No they did not. I just threw that in there. I see your point but it does
not change what I believe, which is why I am not going to go round and round
on this. That is what is so nice. We can believe what we want. So what if
someone disagrees with that. That is what makes this and other free nations
so great, that we can do this and not be afraid. Like others on this list
said, I am not going to say anything on this list that I would not say in
person. 
I will on occasion state my views, opinions, beliefs, etc... As will
everyone else. I say what I want to say. If I feel I have to defend what I
say I will, otherwise I just leave it at that. 
I do respect what you and others have to say. We are all very passionate
about what we believe and that is great. I hope that no matter what happens
in this great nation of ours, we never lose that passion. 

Bruce


-----Original Message-----
From: Jim Davis [mailto:[EMAIL PROTECTED] 
Sent: Wednesday, September 26, 2007 9:48 PM
To: CF-Community
Subject: RE: Electability and Religion (Yeah, More Atheist Stuff)

> -----Original Message-----
> From: Bruce Sorge [mailto:[EMAIL PROTECTED]
> Sent: Thursday, September 27, 2007 12:21 AM
> To: CF-Community
> Subject: RE: Electability and Religion (Yeah, More Atheist Stuff)
> 
> Simple as that. I have firm religious believes that I am not going to
> give
> up just because someone offered their opinion.

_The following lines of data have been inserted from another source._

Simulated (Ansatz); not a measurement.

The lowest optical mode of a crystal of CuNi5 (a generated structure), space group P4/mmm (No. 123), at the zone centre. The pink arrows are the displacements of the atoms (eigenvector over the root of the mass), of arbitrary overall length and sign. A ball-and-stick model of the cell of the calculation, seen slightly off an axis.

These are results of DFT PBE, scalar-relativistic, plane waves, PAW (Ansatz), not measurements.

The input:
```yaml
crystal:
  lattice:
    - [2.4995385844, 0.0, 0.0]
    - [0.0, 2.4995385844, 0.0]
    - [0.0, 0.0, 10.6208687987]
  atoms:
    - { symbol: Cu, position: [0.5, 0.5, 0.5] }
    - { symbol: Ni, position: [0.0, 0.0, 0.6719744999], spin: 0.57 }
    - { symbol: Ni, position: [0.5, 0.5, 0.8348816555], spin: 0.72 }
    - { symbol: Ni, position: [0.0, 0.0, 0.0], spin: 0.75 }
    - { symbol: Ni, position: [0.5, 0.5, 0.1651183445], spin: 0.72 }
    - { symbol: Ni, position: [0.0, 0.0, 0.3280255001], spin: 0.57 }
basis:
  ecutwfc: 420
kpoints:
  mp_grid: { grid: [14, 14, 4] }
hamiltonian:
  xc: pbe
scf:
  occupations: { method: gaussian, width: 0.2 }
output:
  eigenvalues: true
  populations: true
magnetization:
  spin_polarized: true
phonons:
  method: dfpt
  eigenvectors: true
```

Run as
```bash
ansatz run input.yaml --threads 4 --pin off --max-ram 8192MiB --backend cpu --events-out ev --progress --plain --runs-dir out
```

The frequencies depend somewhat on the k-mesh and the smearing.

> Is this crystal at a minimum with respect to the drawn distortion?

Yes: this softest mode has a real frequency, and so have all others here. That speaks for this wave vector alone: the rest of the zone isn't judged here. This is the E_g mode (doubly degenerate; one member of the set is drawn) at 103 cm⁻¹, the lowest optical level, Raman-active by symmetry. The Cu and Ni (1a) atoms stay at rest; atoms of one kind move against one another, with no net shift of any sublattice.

I'm sorry, but did somebody (anybody) challenge any religious belief in the
thread?  That was not my intention.

(I hope you're not saying that your religious beliefs somehow hinge on the
founding fathers agreeing with you.)  ;^)

For my part my points are:

1) There is formalized, legal discrimination against non-believers in
several states.  This is the worst kind of discrimination: discrimination
against me.

2) The "founding fathers" were not some homogenous group of modern
Christians: they ran the same gamut that we see in any large, diverse group
of Americans.  Some were specifically anti-religious (while perhaps not
anti-God), others were devout.  Some were apathetic about religion, others
passionate.

All we can say for certain is that they government they drafted specifically
eliminated religion as a foundational or moderating element while ensuring
it's free exercise.  The idea that America was founded as a "Christian
nation" is false.  At the same time America was clearly designed to be
openly accepting of religion amongst its population.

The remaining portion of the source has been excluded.